Workers at the Pueblo Chemical Agent-Destruction Pilot Plant pose for a photo before destruction of the final munition in the chemical weapons stockpile stored at the U.S. Army Pueblo Chemical Depot, Colorado, on June 22. More than 2,613 U.S. tons of mustard agent were destroyed since agent destruction operations began in March 2015.
A control room operator at the Pueblo Chemical Agent-Destruction Pilot Plant watches as the final munition in the chemical weapons stockpile stored at the U.S. Army Pueblo Chemical Depot, Colorado, is destroyed on June 22.
A camera at the Pueblo Chemical Agent-Destruction Pilot Plant captures the final munition in the chemical weapons stockpile stored at the U.S. Army Pueblo Chemical Depot, Colorado, as it moves toward destruction on June 22.
Workers at the Pueblo Chemical Agent-Destruction Pilot Plant destroyed the final munition in the stockpile of obsolete chemical weapons stored at the U.S. Army Pueblo Chemical Depot.
The final round of the stockpile was safely destroyed June 22, said Walton Levi, site project manager, PCAPP.
“Thanks to the dedication, focus, and persistence of our workforce, we have honored our commitment to destroy the Colorado chemical weapons stockpile,” Levi said.

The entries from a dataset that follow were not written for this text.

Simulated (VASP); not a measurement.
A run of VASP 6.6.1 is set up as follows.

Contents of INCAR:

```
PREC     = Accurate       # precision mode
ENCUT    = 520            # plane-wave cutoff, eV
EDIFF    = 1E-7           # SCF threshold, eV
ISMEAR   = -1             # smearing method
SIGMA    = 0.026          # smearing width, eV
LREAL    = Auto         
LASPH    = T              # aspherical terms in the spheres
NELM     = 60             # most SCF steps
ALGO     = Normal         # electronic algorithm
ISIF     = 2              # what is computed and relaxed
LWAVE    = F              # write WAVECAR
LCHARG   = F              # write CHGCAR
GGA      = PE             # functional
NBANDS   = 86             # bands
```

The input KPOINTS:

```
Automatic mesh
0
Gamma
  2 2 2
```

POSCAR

Plant workers destroyed the last of more than 780,000 mustard agent-filled munitions in the Static Detonation Chamber complex, which augmented the main plant where most of the stockpile was destroyed, Levi said. More than 2,613 U.S. tons of chemical agent were destroyed since agent destruction operations began in March 2015.
“This achievement is a giant step toward the United States’ commitment to the Chemical Weapons Convention treaty – the safe and environmentally compliant elimination of weapons of mass destruction,” said Michael Abaie, program executive officer, Assembled Chemical Weapons Alternatives.
“I congratulate everyone who worked to make this happen,” Abaie said. “This would not have been possible without the Pueblo workforce and the community’s support of our program.”
“We are honored to join the previous seven demilitarization sites in completing the destruction of the stored munitions,” said Todd Ailes, project manager, Bechtel Pueblo Team. “Above all and most importantly, we finished the mission safely, which was paramount to successfully completing destruction.”
The U.S. reports destruction of chemical weapons to the Organisation for the Prohibition of Chemical Weapons, an intergovernmental organization that implements the Chemical Weapons Convention treaty.
The last phase for the Pueblo plant is closure, which program officials say should take three to four years. The other program site is currently destroying the chemical weapon stockpile stored at Blue Grass Army Depot in Kentucky, and they expect to complete their destruction mission in the coming months, Abaie said.